Retired KU professor’s annual Stop Day tour scheduled for Friday

Kansas University Professor Emeritus Ted Johnson prepares to lead his Stop Day walking tour of the KU campus in May 2012.

Stop Day tour itinerary

KU Professor Emeritus Ted Johnson provides an hour-by-hour schedule for his Stop Day tour, in case visitors would like to drop in partway through. The tour runs from 9 a.m. to 6 p.m. Friday. The itinerary:

9 a.m.: KU Natural History Museum (portico of Lippincott Hall in case of bad weather)

10 a.m.: Lippincott Hall

11 a.m.: Twente Hall

Noon: Watson Library

1 p.m.: Lunch at the Burge Union

2 p.m.: Green Hall (School of Law)

3 p.m.: Chi Omega fountain

4 p.m.: World War II Memorial Campanile

5 p.m.: Arthur D. Weaver Court, adjacent to Spooner Hall

More details on the tour stops are available at news.ku.edu.

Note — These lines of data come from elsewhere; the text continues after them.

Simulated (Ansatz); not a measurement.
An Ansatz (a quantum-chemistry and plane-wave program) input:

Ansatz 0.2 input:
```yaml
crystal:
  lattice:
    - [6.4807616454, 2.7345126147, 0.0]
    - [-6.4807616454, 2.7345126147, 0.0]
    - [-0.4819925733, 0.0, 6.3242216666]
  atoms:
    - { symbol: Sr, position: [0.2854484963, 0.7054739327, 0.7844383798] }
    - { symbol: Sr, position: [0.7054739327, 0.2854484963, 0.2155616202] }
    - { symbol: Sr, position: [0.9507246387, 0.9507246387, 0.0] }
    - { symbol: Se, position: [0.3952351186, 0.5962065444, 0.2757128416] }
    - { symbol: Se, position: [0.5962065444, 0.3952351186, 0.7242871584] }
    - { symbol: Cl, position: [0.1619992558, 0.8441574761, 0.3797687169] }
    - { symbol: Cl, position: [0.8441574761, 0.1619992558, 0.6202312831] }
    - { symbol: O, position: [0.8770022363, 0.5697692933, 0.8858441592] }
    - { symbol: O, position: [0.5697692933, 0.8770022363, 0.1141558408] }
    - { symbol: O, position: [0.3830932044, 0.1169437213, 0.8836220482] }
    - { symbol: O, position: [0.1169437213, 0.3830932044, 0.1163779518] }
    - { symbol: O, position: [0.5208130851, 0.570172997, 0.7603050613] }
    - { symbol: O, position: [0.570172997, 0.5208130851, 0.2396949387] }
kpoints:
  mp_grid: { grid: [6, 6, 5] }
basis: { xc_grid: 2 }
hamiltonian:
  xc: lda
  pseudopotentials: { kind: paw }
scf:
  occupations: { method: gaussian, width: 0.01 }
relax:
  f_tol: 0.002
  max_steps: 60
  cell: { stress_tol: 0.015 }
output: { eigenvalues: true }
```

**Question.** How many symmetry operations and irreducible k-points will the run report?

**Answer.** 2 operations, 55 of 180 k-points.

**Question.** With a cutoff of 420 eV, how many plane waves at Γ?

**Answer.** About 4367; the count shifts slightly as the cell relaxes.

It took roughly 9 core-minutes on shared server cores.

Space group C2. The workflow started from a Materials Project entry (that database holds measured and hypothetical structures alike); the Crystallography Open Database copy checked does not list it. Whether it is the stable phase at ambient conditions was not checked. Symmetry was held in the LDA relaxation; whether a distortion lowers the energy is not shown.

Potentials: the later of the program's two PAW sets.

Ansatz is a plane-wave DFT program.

Continuing a tradition now 20 years old, Kansas University Professor Emeritus Ted Johnson will again give his annual spring Stop Day tour of the KU campus Friday. It’s open to anyone who’d like to come along.

Johnson, who retired in 2001 after 33 years as a professor of French, began giving the tour each May on Stop Day, when classes halt for a day before finals begin, in 1993. He’s continued the custom since he stopped teaching classes after 2010.

The tour visits a number of iconic buildings and landmarks on campus, but visitors can expect more than just bits of trivia and history. Johnson, and whoever’s along for the ride, will explore connections between architecture and ancient mythology, meditations on life and death and whatever other ideas might come up.

“It’s a time to sort of stop, look and listen,” Johnson said.

That’s why he picked Stop Day for the annual tour, he said: It’s the perfect time to break from frantic campus life for a bit of conversation and reflection. The word “school,” after all, comes from a Greek root meaning “leisure,” he said.

And he welcomes input from people who join him.

“Nobody can talk for nine hours,” Johnson said. “My gosh.”

The tour runs from 9 a.m. to 6 p.m., but Johnson sticks to an hour-by-hour itinerary so that visitors can drop in and out as it progresses. It starts in front of the KU Natural History Museum on Jayhawk Boulevard (or in the portico of nearby Lippincott Hall, in case of bad weather). Other sites include Watson Library, the Chi Omega Fountain and the World War II Memorial Campanile.

Johnson also provides an early-morning campus tour coinciding with the Autumnal Equinox each year, and he offers tours by appointment for people who can’t make the scheduled outings.

As a scholar, Johnson’s interest was in the interrelations between different arts, and that’s what visitors can expect to learn about from his tour, he said.

“A university has to do with everything in the universe,” Johnson said, “and if we exclude something from that, then we’re not a university anymore.”